The fact that Tehran dared to nominate him speaks volumes about how it views American policy: weak and indecisive. It also shows that Iranian President Hassan Rouhani is neither serious about the trust that has been offered to him by Western powers, nor deserving of it.

Tehran’s belligerent foreign policy has always been a corollary of its antidemocratic nature. The regime has defined itself through the brutal suppression of opposition forces. And Abutalebi has been present through all of it.

By picking Abutalebi, Rouhani was showcasing the direct and deliberate connection between the regime’s core principles of repression and terrorism and his own faction’s policy objectives.

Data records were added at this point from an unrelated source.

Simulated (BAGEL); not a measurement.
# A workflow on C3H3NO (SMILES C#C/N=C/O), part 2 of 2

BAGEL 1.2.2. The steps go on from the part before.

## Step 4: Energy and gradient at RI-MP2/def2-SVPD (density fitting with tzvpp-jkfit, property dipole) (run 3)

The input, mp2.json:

Abutalebi is a man accused by Italy’s courts and police of involvement in the 1993 assassination of Mohammad Hossein Naghdi, a former Iranian diplomat who defected and joined the opposition National Council of Resistance of Iran. Naghdi was assassinated in Rome in 1993. At the time, the New York Times reported that the assassination “was the latest in a series of killings of opponents of the Tehran government.”

As recently as 2008, an Italian court uncovered evidence that Naghdi’s killing was ordered by the Iranian regime and that the persons tasked with that assassination were directly answerable to Abutalebi in his capacity as the Iranian ambassador to Rome.

The very beginnings of Abutalebi’s “diplomatic” career were marked by direct involvement with the most radical elements of the regime. He then went on to hold positions in a government that indisputably dealt in terror and political assassination as it consolidated its hold on power.

Even if his involvement in the Iranian hostage crisis was the only mark against Abutalebi, it would be enough to qualify his appointment as – in the words of Texas Sen. Ted Cruz – “a deliberate and unambiguous insult to the United States.” The possibility that he has the blood of dissidents on his hands only makes that insult all the more stark.

Make no mistake: That insult is being delivered straight from the desk of the Iranian president, a man whose election was touted in Western media as a victory for moderation within the historically repressive, theocratic regime, which calls into question the U.S. government’s assumption that it is now paired with an earnest partner in negotiations.

There are reports that representatives of the Obama administration “said the subject did not intrude on the last round of [nuclear] negotiations, held in Vienna, and they predicted that it would not affect the chances of an agreement, since the Iranian government had other motivations to conclude a deal.”

What shockingly unintentional honesty! It’s hard to tell whether this sentiment is based on a realistic understanding of those “other motivations,” or whether it expresses a fantasy.

Of course Iran has other motivations. But in light of the close connection between the mainstream of the current regime and the radical elements that founded it, it seems clear that those other motivations are not to change the status quo, but to uphold it.

This important but brief diplomatic controversy should not distract the administration and policymakers from the deplorable and unacceptable actions of the Iranian government. The mullahs and Rouhani continue to support Syria’s Bashar al-Assad; execute dissidents and ordinary citizens (more than 700 during the brief tenure of Rouhani); sustain their stifling repression of political opposition (evidenced in the brutal raid on political prisoners at the notorious Evin prison in Tehran late last month); reject the sustained presence of international journalists; attack opposition groups beyond their borders; and proclaim publicly their nuclear ambitions.

There is one simple fundamental question that the administration and policymakers must answer:

What is the basis for the United States to trust this regime to abandon its pursuit of nuclear weapons?